Others remodel biblical passages into an Armageddon roadmap. They interpret every new conflict as a prelude to WWIII. Some even hope to accelerate these wars in order to hasten the prophesied return of Jesus.
But worse yet, some use the Bible to promote a political party or espouse partisan viewpoints.
For instance, “Thou shalt not kill” recently gained favor with the leak of a Supreme Court opinion on abortion. While the commandment is paraded on placards around the court steps, it remains noticeably absent from any discussion of wars or capital punishment.
But the most wicked use of Bible authority came last year when protesters sought to forcefully oppose the transfer of power. In trying to reinstate “God’s favored one,” they showed little understanding of the commandment “Don’t take the name of the Lord your God in vain.”
Now, I know that I have little chance at getting anyone to discard their favorite biblical opinions. I can only hope that we can enlarge our views. The Bible is infinitely bigger than any of our theories. Nobody carries God in their pocket.
The Bible was largely written to answer the questions of who created the world and why it was created
The answer to “Who?” is God.
The answer to “Why?” is because he loves US. You and me.
My Bible — not the wicked one —tells me that God loves all of us the way he loves each of us. And he loves each of us as if he loved only one.
So however one prioritizes the commandments, Jesus clearly announced his ranking — Love the Lord your God with all your heart and your neighbor as yourself.

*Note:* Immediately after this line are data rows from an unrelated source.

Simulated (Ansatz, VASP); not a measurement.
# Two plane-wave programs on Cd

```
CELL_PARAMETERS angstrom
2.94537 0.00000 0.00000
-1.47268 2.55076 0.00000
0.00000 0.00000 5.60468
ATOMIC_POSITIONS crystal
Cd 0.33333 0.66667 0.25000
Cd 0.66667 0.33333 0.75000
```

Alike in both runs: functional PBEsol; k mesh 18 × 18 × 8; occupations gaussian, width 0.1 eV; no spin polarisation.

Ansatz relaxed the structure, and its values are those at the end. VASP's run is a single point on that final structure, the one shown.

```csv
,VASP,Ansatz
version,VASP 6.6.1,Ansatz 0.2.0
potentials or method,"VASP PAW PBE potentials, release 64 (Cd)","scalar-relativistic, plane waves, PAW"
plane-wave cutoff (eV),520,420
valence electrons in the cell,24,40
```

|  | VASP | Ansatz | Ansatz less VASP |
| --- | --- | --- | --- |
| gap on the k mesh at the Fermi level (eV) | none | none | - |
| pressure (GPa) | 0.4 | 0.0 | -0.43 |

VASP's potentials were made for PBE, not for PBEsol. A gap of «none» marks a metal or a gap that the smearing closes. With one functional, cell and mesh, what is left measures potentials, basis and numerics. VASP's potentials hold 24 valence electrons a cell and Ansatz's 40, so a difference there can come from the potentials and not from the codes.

Our issues are complicated and intertwined. They won’t be resolved with a single verse or be dismissed with clever edits. But they can be better understood through God’s loving eyes.
Fortunately grace prevailed for our hapless printers when a 17th century judge dismissed their fine. If you’re curious to see the Wicked Bible, the University of Canterbury will post their digitized findings on the web in coming months.